The Pentagon accused the Chinese of "harassment" in international waters; Beijing denounced the Americans for operating illegally in its exclusive economic zone. Most strikingly, the price of oil rose by $3 a barrel. What is it about this particular patch of ocean that generates such heat and anxiety over an apparently trivial incident?
On a map the South China Sea is a shallow tropical pond scattered with tiny desert islands, but geopolitically it is one of the most tense and complicated waterways in the world. Half a dozen countries squabble over the islands it contains; the world's richest and most powerful countries depend on the shipping lanes on the surface of the ocean, and gaze greedily at the oil which is believed to lie below.
If the military planners' nightmare scenario of a superpower war in Asia were ever to come true, the South China Sea might very well be where it all starts.
There have been military conflicts before, involving more than water hoses. In 1976, the Chinese forcibly seized the Paracel Islands, south of the site of Sunday's encounter, from Vietnam. In 1988 the same two countries fought a sea battle over Johnson Reef in which 70 Vietnamese sailors died.

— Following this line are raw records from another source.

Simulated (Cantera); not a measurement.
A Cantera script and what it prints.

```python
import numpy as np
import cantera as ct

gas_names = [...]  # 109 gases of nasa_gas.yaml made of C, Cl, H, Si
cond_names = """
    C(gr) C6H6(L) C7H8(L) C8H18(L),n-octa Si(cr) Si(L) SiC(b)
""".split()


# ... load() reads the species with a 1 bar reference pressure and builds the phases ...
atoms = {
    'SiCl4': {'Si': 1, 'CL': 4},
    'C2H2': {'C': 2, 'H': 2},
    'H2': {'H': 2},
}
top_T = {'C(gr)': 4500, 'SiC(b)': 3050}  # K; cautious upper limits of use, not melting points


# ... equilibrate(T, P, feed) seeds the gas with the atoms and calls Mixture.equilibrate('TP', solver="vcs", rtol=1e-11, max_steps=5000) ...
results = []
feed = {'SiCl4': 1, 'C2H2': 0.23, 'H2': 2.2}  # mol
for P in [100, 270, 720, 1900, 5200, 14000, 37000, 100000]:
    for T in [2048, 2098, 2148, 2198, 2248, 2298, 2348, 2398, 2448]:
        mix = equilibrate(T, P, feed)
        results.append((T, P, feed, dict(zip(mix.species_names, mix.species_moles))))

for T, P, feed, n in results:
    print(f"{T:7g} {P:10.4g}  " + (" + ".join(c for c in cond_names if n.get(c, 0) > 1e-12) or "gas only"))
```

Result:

Six countries, including China, claim some or all of the Spratly Islands, still further south. But two countries above all find themselves in long term rivalry: China and the United States. It was over the South China Sea that an American spy plane was involved in a mid-air collision with a Chinese fighter in 2001 — the rivalry will become even more pronounced as plans advance for the US anti-missile programme.
However vigorously the Pentagon planners may deny it, the principle object of the anti-missile shield is the long-term military power of China. A crucial element of it will be missiles launched from naval ships that will knock out enemy ballistic missiles during flight. In the event of an attack from anywhere in southern China, the naval element of missile defence would be in the South China Sea.
Half the world's merchant traffic by tonnage passes through it, two-thirds of it crude oil. Whoever controls sea passage through the South China Sea has power over some of the largest and fastest growing economies in the world. And it is this which makes even a water fight a matter not only of local, but of international concern.